"expected gains in market share"

Christian Fredrik Kalager Schaller uraeus at gnome.org
Thu Apr 6 08:42:34 UTC 2006


On Wed, 2006-04-05 at 20:41 -0400, Eric S. Raymond wrote:
> Cam <camilo at mesias.co.uk>:
> > If support for iTunes is a real requirement, then *all* linux distros 
> > will be unable to provide something that even comes close. Pester Apple 
> > for a linux iTunes...
> > 
> > If basic mp3 support is the requirement, then *all* linux distros (with 
> > some minor tweaks, sure) will do the job. I'm sure J Random would back 
> > me up on that.
> 
> Hm.  I was under the impression that the iTunes format was essentially
> a DRM wrapper around MP3 and that stripping it off ore re-applying it 
> isn't hard.  I guess I must have that wrong?

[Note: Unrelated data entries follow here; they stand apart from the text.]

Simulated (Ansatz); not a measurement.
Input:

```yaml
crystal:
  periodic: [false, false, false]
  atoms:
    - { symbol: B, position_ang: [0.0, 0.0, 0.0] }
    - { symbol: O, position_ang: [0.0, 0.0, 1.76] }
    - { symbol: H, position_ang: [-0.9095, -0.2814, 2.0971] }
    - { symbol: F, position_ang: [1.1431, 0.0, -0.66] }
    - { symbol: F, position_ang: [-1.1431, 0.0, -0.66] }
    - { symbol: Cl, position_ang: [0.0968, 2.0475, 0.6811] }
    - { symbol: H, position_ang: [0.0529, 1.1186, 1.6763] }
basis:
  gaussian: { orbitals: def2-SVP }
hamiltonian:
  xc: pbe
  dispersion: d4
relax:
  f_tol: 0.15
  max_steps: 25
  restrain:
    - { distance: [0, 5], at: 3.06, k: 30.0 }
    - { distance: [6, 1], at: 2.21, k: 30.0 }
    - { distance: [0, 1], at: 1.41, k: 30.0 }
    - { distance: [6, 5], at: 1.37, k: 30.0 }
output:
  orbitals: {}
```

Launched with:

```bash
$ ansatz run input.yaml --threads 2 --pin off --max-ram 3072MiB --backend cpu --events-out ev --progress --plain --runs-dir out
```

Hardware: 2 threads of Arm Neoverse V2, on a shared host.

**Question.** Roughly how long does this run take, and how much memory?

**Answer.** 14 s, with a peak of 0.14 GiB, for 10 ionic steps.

Yes, you have that very wrong. First of all with laws like DMCA
'stripping it off' would be illegal. We do not agree with the law, but
it is the law at least in the US, but also many EU countries are these
days rolling out DMCA like laws. No idea about the rest of the world.
It is also not easy at all I think to strip it off even if you are in a
place without DMCA, sharpmusique and friends don't actually strip it
off, instead they grab the music from the iTunes store before the DRM is
applied.

As others has mentioned the format in question is not mp3, but AAC.
The license fees and terms for this can be found here:
http://www.vialicensing.org/products/mpeg4aac/license.terms.html

Even if Red Hat coughed up the money to support AAC they would still be
unable to legally support Fairplay as Apple has disallowed anyone else
from licensing/using it.

And as I have mentioned before. As soon as you start bundling a licensed
technology like this then you can't have any of your GPL applications
use it.

My suggestion is that instead of continuing this, by this time
repetitive and boring discussion, you instead buy yourself a copy of
RHEL Workstation which do come with support for some properietary
formats including mp3 afaik. If you are missing some formats then you
can complain as paying customer to Red Hat customer support.